Alieniloquent


Three little, two little, one little-endian

April 24th, 2007

I recently found myself wanting a Cocoa class that represents a set of 8-bit bytes. Cocoa has NSCharacterSet, but that is for unichar, not uint8_t. So I wrote one. It was easy enough, I gave it an array of UINT8_MAX booleans and said that if a particular element in the array was YES then that byte was in the set, and not if the element was NO.

Initially the class only knew how to answer questions of membership: is a byte in the set or not? But then I found a number of places where I was enumerating all possible values and testing for membership, so I figured adding a method that would return a NSData with just the bytes included in the set would be useful.

So I wrote this:

- (NSData *) dataValue
{
  NSMutableData *result = [NSMutableData data];
  for (unsigned i = 0; i <= UINT8_MAX; ++i)
  {
    if (contains[i])
      [result appendBytes: &i length: 1];
  }
  return result;
}

I had unit tests that proved it worked, and they all passed, so I checked in. All was good in the world.

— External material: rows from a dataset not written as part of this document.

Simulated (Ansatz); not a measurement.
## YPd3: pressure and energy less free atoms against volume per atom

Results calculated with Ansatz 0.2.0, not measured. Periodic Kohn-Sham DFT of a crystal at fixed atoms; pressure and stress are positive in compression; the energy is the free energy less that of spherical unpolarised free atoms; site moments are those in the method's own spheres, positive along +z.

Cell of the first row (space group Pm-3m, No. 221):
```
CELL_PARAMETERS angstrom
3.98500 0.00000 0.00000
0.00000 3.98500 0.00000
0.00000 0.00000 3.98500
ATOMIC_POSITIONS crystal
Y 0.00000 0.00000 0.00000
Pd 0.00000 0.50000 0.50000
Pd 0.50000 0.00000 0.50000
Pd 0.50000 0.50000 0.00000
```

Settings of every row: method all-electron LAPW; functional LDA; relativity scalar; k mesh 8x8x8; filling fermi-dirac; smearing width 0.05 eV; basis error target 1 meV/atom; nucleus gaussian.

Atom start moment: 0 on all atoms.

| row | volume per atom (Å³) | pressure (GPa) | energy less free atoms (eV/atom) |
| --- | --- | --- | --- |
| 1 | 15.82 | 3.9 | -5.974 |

Five days later, I flip open my laptop and decide to use the program this code is part of. I always try to eat my own dog food, and I prefer the freshest dog food I can get. So, whenever I want to use this application, I delete it, update from our Subversion repository, and build it.

Much to my surprise, when I built it on my laptop, some of those tests did not pass. I was expecting the NSData returned from -dataValue to have certain bytes in it. The NSData I actually got back did have the correct number of bytes, but they were all zeroes.

I banged my head against it for about twenty minutes, until I had a flash of insight. My desktop machine at home is an iMac, and inside it is an Intel Core Duo processor. My laptop is a PowerBook, and inside it is a Motorola G4 processor. The Core Duo, like most other Intel processors, stores numbers in the little-endian format, whereas the G4 stores them in big-endian format.

Endianess is a computer topic that makes a lot of programmers’ heads hurt. Unfortunately, Cocoa programmers do have to think about this now. Since Apple switched from their old, big-endian, Motorola platform to their new, little-endian, Intel platform, applications that are meant to run on both have to be aware of byte-order issues.

Computers store data in bytes, which are eight bits long. However, eight bits is only enough to store a number up to 255. In order to store larger numbers, computers just concatenate bytes together. A 16-bit number is comprised of two bytes, and a 32-bit number is comprised of four. The endianess of a system determines what order those bytes are stored in.

When you read a decimal number like 4242, you read it from left to right. The most significant digit is the left-most digit. Similarly, when you read a binary number like 1000010010010, the most significant digit is the left-most digit. If we divide that number into bytes, 00010000 10010010, the left-most byte is called the most significant byte, or the high-order byte. The right-most byte is called the least significant byte, or the low-order byte.

A big-endian processor, like the G4, stores numbers exactly like you’d read them. So if you read a 16-bit integer in big-endian order, the first byte you read is the high-order byte. Now, if the number is less than 255, for example 42, you’ll get this: 00000000 00101010.

A little-endian processor, like the Core Duo, stores numbers just the opposite of how you’d expect. The first byte you read is the least significant byte, followed by the next most significant byte, and then so on. So when we read our binary number in we’ll get 10010010 00010000 instead of what we expected. Now, if we look at that small number again, you’d get this: 00101010 00000000.

So, to bring this back to my bug. The unsigned type is actually an unsigned 32-bit integer. Since my code was manipulating a set of 8-bit numbers, every single number would fit into the low-order byte of that unsigned, thus leaving the other three bytes all zero.

The line of code where I do this:

[data appendBytes: &i length: 1]

Is a clever little trick I’ve used to avoid having to actually declare a one-byte array when I want to append just one byte. It works great if i is actually an uint8_t. It also works great if i is an unsigned and stored in little-endian format, since the first byte happens to be the byte I’m interested in. However, on a big-endian processor, that will reference the most significant byte of the number instead, and since i never gets any bigger than UINT8_MAX (which is 11111111 in binary), that byte will always be zero.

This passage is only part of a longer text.